When Jomo Kenyatta was broke in Britain

Jomo Kenyatta and other delegates during a get together in Lancaster House in London in 1962.

Rarely do rent defaulters get celebrated by their landlords. One distraught landlord, government papers show, went to the government seeking to be paid 18 months’ rent owed by one Johnstone Kenyatta.

The landlord, Sydney Hosken, petitioned the colonial office to help him recover the debt. A government official later wrote to the colonial office, Downing Street on September 1939, detailing how Kenyatta had to move from his apartment on the ground floor to the attic on 95 Cambridge Street Victoria.

What galled the landlord then was that although Kenyatta was no longer getting any meals, he still looked well-fed, travelled to Denmark and dressed sharply.

Kenyatta had been dispatched to London by Kikuyu Central Association (KCA) in 1929 to present a petition to the government on a number of issues among them interference with the African culture by missionaries who wanted female genital mutilation banned. It was KCA that had raised funds to send him to Britain and had secured the house for him, but according to government reports the association was now unhappy and wanted him to return.
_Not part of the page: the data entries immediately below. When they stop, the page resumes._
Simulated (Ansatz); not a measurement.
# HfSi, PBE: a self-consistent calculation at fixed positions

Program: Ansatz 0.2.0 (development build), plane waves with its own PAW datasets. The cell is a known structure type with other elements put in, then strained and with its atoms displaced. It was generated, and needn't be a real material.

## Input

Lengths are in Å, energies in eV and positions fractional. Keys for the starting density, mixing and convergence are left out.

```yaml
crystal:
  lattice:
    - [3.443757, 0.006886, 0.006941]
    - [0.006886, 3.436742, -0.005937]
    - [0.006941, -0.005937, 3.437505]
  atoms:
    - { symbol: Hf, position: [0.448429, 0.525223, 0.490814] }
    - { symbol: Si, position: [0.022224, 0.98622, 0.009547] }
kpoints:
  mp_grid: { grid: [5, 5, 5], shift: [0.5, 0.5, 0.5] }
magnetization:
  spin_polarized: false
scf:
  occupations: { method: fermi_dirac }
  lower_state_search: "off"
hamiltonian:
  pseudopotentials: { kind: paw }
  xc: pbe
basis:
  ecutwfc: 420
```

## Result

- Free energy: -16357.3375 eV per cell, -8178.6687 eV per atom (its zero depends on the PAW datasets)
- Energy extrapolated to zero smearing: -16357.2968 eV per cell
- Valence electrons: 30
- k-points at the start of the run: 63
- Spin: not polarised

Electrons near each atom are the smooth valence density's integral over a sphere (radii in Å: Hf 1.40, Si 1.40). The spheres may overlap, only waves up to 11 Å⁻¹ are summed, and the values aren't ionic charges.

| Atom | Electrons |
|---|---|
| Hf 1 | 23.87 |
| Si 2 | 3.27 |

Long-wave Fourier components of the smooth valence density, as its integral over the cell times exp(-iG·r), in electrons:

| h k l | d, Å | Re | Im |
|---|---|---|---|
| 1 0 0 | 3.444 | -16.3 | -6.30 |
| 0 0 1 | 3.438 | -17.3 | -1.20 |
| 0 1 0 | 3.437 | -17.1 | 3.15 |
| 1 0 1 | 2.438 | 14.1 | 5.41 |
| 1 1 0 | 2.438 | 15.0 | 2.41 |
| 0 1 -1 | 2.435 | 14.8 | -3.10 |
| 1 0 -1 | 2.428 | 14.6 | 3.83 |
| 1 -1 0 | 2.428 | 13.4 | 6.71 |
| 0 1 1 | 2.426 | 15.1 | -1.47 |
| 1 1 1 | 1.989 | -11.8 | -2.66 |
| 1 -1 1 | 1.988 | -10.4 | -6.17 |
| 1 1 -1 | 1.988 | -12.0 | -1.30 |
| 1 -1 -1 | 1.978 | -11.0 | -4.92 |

The Metropolitan too was roped into this saga and it prepared a brief report: “He still owes a fair amount of money for rent from his previous residence there in 1936 but appears to be able to convince the landlord, Mr Sidney Hosken, that he can obtain the arrears by writing to Stephen Gechugu of P.O Box 59, Nairobi, Kenya, South Africa.”

The colonial government was spying on him, especially after learning that he (Kenyatta) had visited Moscow.

This version of a broke Kenyatta stranded in London with no means of raising fare home was contradicted by a Scottish missionary, AR Barlow, who met Kenyatta in Southampton in 1929.

According to Barlow, Kenyatta spent money carefully, avoided temptations and survived on three Sterling Pounds per week.

According to the missionary, Kenyatta had adapted well to life in Britain and appeared to mix well with Europeans.

To calm the colonial government’s fears over his ties with communists after his trip to Moscow, Kenyatta was advised by his former boss, Nairobi Municipal Council’s McGregor Ross, to allow government spies to go through his mails.

Today, a blue circular plaque on this address reads,” English Heritage: Jomo Kenyatta: First President of Kenya lived here 1933-1977.